I agree with the person who
By: Raechal | Wed, 08/19/2009 - 19:51
I agree with the person who said the show accurately reflects the white experience of handling (not handling) race, particularly in the '60s in America. This is a well written post, however, it misses the point that during this time anyone who wasn't male and white and heterosexual was pushed to the margins of society. But like her, I agree that I think Weiner is going to address that as the decade wears on. At the same time, I think it's safe to say the show won't confront race in the same head-on way it does some other issues for the simple reason that it's a mostly white writing/creative staff. We can't/won't/just don't talk about race candidly. But I'll be watching to see how they do. I wrote a post talking more about where I think the women characters are headed over at TheLoop21.com: http://theloop21.com/1960s-Mad-Men-and-women
I agree with some of the
By: Miscellanie | Mon, 08/17/2009 - 09:03
I agree with some of the comments here: isn't the point the Mad Men makers are making a historically accurate one: that the show's white protagonists were thoroughly naive, afraid, and silent about race as they careen into 1963? Isn't this point itself constructive to the current dialogue about race as we discuss it?

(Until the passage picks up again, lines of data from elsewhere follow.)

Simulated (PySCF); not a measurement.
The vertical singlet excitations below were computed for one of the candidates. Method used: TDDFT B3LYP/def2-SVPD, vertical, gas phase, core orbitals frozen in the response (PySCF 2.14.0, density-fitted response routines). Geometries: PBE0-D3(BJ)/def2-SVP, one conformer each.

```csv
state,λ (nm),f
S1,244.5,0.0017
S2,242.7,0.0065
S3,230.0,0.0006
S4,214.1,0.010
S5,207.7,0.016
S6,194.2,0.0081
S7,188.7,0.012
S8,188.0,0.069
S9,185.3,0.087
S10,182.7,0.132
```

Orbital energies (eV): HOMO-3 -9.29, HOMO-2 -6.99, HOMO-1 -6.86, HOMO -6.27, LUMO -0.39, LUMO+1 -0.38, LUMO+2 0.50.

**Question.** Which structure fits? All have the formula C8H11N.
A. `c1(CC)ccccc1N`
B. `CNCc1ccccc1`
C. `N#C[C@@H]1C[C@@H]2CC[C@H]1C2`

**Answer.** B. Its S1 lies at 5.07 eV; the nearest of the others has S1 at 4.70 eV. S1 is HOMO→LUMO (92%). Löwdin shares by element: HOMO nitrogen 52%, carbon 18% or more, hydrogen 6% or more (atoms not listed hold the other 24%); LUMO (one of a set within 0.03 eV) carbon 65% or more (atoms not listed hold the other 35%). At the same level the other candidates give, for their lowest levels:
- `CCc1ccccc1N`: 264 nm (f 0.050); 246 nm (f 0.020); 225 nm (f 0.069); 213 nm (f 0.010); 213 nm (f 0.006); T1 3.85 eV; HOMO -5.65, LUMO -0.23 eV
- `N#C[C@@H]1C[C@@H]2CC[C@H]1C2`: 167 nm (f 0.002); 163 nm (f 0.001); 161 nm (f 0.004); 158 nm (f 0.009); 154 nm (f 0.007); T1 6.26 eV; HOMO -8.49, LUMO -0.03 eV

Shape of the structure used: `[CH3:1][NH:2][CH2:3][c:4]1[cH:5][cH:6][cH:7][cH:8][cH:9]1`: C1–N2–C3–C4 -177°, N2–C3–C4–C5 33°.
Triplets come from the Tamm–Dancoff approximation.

Gearing Up? Or Tapping Out?
By: fauxrealtho | Sun, 08/16/2009 - 12:29
I don't know which way they're going to take this.
Season One was really about setting the stage for the more blatant social commentary in Season Two, and to my delight they really went for it last season. It seems they are setting Season Three's female characters up to either radicalize and take on subcultural/feminist ideals (didn't Betty Friedan's seminal book come out in '63?) or choose to adhere to the patricarchal norms that have presided over them to date.
Along these lines, I'm wondering if the subtlety of the characters of color -- and the invisibility of so far -- is purposeful for the upcoming season's narrative, or if they are backing off out of cowardice (I understand a majority of the writers on the show are white women). So far the narrative arc makes sense, but only if race comes to the forefront. Soon.
If race doesn't take a major portion of this season's subject matter considering that this season takes place in 1963, I'm calling it TV Race Fail 2009.
It's not 'being afraid' of
By: caryatis | Sun, 08/16/2009 - 12:06
It's not 'being afraid' of race, it's part of the realism of the show. White people hang out with other white people and don't have to confront racism--it's true today, and in the 1960s, they probably didn't talk about race at all.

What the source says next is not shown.